Introduction
The aim of these tutorials is, initially, to show you how to create a simple game, from scratch, without the help of higher level APIs like XNA or DirectX which automate half the process for you. All we will be using is a Windows Form and GDI+ to do some basic drawing, and for a little extra convenience, a few of the Form's events.
In this tutorial, we will cover double buffering to remove any flickering, setting up a simple FPS counter, getting input from the player, and drawing sprites to the screen.
Step 2: Drawing A Scene
Reducing The Flicker
If we had been using a separate thread to run the logic and draw to the screen, we may have seen that the screen flickers as new items are drawn to it. You may even have seen your applications flicker if there are a lot of controls on it. A solution to this problem is to use Double Buffering.
We already have one buffer which is the screen. This buffer is used by the graphics card to update your display. If we draw directly to this buffer, then we can see any change almost immediately, which results in flickering. With only small amounts of drawing like we are doing at the moment, you may not notice any flickering, but as the amount of drawing being done increases, the effects become much more obvious.

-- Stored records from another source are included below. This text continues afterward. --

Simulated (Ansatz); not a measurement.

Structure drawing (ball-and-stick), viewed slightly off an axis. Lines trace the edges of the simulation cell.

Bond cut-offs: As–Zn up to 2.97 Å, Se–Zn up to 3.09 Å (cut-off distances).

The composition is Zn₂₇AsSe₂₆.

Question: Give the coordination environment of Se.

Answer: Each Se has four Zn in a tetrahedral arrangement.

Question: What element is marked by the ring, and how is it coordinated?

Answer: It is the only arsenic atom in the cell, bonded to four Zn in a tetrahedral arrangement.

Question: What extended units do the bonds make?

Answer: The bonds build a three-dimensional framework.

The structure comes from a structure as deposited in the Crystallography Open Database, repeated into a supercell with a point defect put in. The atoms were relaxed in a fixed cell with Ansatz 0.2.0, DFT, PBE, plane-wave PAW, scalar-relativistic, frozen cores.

With double buffering, we have two buffers, a back buffer and the screen. We do all our drawing on the back buffer, and then draw the back buffer to the screen in one go. This removes the flickering problem. A variation of double buffering is Page Flipping. In page flipping, the graphics card does the extra work. It will have two buffers in its VRAM. One of them will be displayed on the screen while we draw to the other. It will then swap the buffers. So, the card displays buffer1 while we draw to buffer2. It will then swap and display buffer2 while we draw to buffer1.
The main difference between the two is that page flipping will always wait for the card's VSync (so it waits until the vertical refresh before drawing the new buffer). This will limit the frame rate to your monitor's refresh rate - while this is not a bad thing, waiting for the VSync may still slow your game down. The advantage of waiting for the vertical refresh though, is that you don't get shearing. Shearing is when we copy the new buffer during a refresh, so the top half of the screen uses the old scene, and the bottom half gets the new scene.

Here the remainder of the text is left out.